Persistence Techniques on Embedded Devices
Getting onto a device is one thing; staying there across reboots and firmware updates is another. Persistence is how an attacker keeps access after the initial compromise, and on embedded systems it has its own shapes because the storage, the boot process, and the update mechanism differ from a PC. Understanding persistence matters for both attacking and defending a device.
Why Persistence Is the Real Goal
An attacker who has to re-exploit a device on every reboot has a fragile foothold. Persistence converts a one-time compromise into lasting control, surviving power cycles and, in the worst case, firmware updates meant to remove it. For anyone defending a fleet, persistence is what turns an incident into an ongoing breach.

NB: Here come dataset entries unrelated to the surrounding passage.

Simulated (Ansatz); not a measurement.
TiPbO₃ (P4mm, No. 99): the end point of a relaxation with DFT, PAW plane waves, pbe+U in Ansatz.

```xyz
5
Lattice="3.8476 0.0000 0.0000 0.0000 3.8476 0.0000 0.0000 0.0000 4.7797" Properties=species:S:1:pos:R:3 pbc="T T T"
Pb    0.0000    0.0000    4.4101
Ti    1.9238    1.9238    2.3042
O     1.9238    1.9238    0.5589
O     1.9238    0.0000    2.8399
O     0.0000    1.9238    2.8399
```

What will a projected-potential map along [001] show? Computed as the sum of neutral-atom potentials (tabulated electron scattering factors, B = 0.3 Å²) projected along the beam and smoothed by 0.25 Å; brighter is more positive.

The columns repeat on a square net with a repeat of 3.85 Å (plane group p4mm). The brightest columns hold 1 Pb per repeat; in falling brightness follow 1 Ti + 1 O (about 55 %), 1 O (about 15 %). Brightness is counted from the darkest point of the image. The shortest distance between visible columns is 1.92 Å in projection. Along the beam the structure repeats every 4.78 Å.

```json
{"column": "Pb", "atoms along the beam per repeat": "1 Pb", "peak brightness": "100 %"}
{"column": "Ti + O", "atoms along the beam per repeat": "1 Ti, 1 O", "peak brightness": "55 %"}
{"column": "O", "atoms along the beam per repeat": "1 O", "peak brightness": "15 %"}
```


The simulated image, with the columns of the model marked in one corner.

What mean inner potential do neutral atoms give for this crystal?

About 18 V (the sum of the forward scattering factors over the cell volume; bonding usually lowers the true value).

On embedded devices persistence is often easier than on a hardened PC, because the same lack of integrity checking that let the attacker in lets them modify the system that boots. The flip side is that understanding where persistence hides tells a defender exactly what to protect and what to inspect when a device is suspected of compromise.
The Writable Filesystem Question
The first thing that shapes persistence is whether the root filesystem is writable. Many embedded devices use a read-only SquashFS root with a small writable overlay for configuration. An attacker has to land their persistence in the writable area, or find a way to modify the read-only image, which the storage layout decides.
mount | grep -E 'squashfs|jffs2|ubifs|overlay'
/dev/mtdblock2 on / type squashfs (ro) /dev/mtdblock5 on /overlay type jffs2 (rw)
A read-only root with a writable JFFS2 overlay tells the attacker exactly where they can persist: the overlay, and the configuration and scripts that live there. It also tells a defender that anything outside the overlay should match the signed image, which is the basis for detecting tampering.
Startup Scripts and Services
The most common persistence is the oldest: add or modify a startup script so the attacker’s code runs at every boot. The device’s init system, whether a classic rcS, a set of init.d scripts, or a systemd unit on larger devices, is the target, and the writable overlay is usually where a persistent entry lands.
# an attacker's persistence appended to a writable startup script
cat /overlay/etc/init.d/rcS.local#!/bin/sh # legitimate config restore... /tmp/.sysmon & # <-- attacker's implant, launched every boot
A backdoor launched from a startup script runs with whatever privilege the init system has, usually root, on every boot. It is simple, reliable, and exactly what a defender should look for: an unexpected entry in a startup script, or a script that does not match the signed firmware, is a classic sign of compromise.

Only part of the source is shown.